Tuesday, October 21, 2003


What wants to integrate with what? Many who have a new app or category of app decide that the way to drive adoption is to integrate it with email. Same for blog aggregators. 

There has been some discussion recently about why this is or might be a good idea. Obviously there are several examples of existing products that do this, and do a very nice job of it.

While I am not convinced that this is the right way to go, I don't want to contest that approach necessarily. 

I want to raise the thought that not all apps that seem similar do better when integrated together, and conversely, some apps that do better together actually are not similar at all. In other words, similarity is not the test for integration.

My exhibit #1: Why not integrate email and instant messaging into one client? Seems like a very obvious idea, and yet it's not been done (effectively right) and in my opinion it's a bad idea.

Superficially, IM is just very fast email. Why not have a checkbox on your mail client that says: "send instantly."

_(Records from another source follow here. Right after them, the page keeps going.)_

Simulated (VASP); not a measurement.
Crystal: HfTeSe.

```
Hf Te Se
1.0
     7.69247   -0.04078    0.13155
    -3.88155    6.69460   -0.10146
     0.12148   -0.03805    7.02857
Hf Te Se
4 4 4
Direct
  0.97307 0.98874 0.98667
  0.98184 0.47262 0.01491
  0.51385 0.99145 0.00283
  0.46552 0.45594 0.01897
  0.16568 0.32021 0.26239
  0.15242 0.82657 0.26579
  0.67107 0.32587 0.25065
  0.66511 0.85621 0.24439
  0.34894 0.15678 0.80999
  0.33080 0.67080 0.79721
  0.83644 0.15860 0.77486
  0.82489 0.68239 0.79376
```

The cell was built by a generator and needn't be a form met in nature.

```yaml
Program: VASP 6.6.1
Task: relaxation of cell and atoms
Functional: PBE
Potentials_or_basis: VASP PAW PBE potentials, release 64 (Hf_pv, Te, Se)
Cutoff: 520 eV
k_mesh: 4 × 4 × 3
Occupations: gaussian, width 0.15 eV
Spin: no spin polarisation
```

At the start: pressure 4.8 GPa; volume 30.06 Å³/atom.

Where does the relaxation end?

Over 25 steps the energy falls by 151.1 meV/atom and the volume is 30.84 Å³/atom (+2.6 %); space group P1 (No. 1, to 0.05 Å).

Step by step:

But no, in my opinion I don't think that would ever work because the mode of use of IM is totally different from email. And the purpose in the user's mind. IM is lightweight and transient, email is richer and more permanent. IM is small and casual, email is bigger and more formal. If we decided to add a 'sent' folder, cc: lists, and rich text editing to IM, we would break it.

I don't know that I believe as firmly that the same is true about email and blog aggregators, but it's food for thought.